Ethiopia

Wild Ethiopia

New paragraphWhen people talk about visiting Ethiopia it is often the churches of Lalibela and the northern cultural circuit many tourists like to visit. However, with wildlife being my main passion and a background in geology, I looked into a very different sort of visit. The trip comprised of three regions:


1) The Danakil Depression to see the amazing sulphur deposits, salt pans and an active lava lake at the top of Erta Ale.


2) Simien Mountain National Park primarily to see the endemic Gelada Monkeys,  Lammergeier and  Walia Ibex and of course the amazing scenery.

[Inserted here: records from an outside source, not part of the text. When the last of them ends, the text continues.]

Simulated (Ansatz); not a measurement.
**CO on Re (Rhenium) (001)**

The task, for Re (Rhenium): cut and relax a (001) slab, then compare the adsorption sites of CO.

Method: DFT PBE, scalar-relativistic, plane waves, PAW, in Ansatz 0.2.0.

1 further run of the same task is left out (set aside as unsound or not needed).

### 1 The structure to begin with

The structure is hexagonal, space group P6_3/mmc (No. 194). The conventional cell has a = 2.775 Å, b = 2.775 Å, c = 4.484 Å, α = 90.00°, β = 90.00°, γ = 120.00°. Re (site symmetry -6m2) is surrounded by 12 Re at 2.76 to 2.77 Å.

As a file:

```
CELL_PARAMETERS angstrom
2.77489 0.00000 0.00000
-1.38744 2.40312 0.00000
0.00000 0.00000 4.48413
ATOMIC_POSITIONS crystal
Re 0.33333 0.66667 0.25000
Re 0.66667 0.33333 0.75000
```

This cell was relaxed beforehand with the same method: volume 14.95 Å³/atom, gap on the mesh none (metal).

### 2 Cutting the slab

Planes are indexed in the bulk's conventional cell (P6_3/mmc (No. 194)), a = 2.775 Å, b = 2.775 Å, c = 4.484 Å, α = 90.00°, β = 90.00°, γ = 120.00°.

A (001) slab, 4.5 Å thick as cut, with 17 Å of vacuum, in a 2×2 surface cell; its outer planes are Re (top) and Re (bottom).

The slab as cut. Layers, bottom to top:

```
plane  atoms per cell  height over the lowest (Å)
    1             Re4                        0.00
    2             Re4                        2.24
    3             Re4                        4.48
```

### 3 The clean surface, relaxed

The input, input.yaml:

3) Bale Mountain National Park to primarily see the Ethiopian Wolves. 


The Danakil Depression

The Danakil region felt like nothing on Earth. Temperatures reached 40 degrees and the conditions were harsh. For the treks to Dallol and the hike up Erta Ale, one had to be accompanied by soldiers (following killings & kidnappings in 2012).  The trek to Erta Ale was around  10km, climbing up to a height of ~640M above sea level at the peak of the volcano.


Starting late afternoon due to the heat the steep climb was completed in the dark using head torches to navigate.


Reaching the peak, the lava lake gave out a red glow. Climbing down into the caldera the hot spot or lava lake was clearly visible. Heading towards the glow in the pitch black was so exciting, I did not know what to expect – but nothing could have prepared me for what I was about to experience. Approaching the edge of the caldera the molten lava was visible as golden red cracks across the surface.


An eruption into the black sky released molten rock into the air. I was torn between taking photos, videos and just watching. Returning to the stone hut for a few hours’ sleep then up at ~5am the next morning and straight back down to the caldera. At one edge the volcano was very active. Lava exploded into the air, maybe 30-40 feet. Explosion after explosion, this activity went on for at least an hour and half. Sunrise was approaching and one could start to see the whole area of the caldera. The gruelling nature of this phase of the trip and the 20km round trek up and down the volcano was worth every moment of being in such challenging conditions.

Sulphur Deposits - To the north of the Danakil Depression is Dallol and this area comprises of an unreal landscape with huge salt crystals shaped like mushrooms.  Passing these structures and through what one would imagine to be moonscape lands is the main attraction: The Sulphur Deposits. There were greens, yellows, oranges and whites everywhere in the shape of crystals as hot water bubbled up to the surface. 



The Salt Pans - Stopping at one area of the salt pans where we witnessed an activity, which has been going on for centuries. Each man had a speciality (salt diggers, cutters and loaders). They use wooden poles to lift slabs of salt which they then broke off into manageable chunks using a type of axe. Once of a practical size they were handed to the cutter, a more skilled job, to shape into equal sized square blocks. Each slab is piled into two towers of about 10, then two are tied together and another man loads them onto the camels. At the end of the day they would begin the long trek to the markets.

Photographic Kit


As I am sure most photographers understand, deciding what kit to take was key. One concern was safety, however, this was not really an issue in Ethiopia. Although I rarely let my kit out of site, the country felt very safe. Now for lens choice. - Eventually I went for my perfect combination regardless of weight. I was very glad I did as I had a lens for just about every occasion. There were times when a 2nd body would have been useful to avoid so many lens changes in harsh conditions, but the weight v benefit equation eventually led me to say one body will be fine.


Canon 1DX / Lenses 200mm-400mm x1.4 - 70mm- 200mm - 16mm-35mm.      

Tripod – Essential for both the long lens work and the landscapes.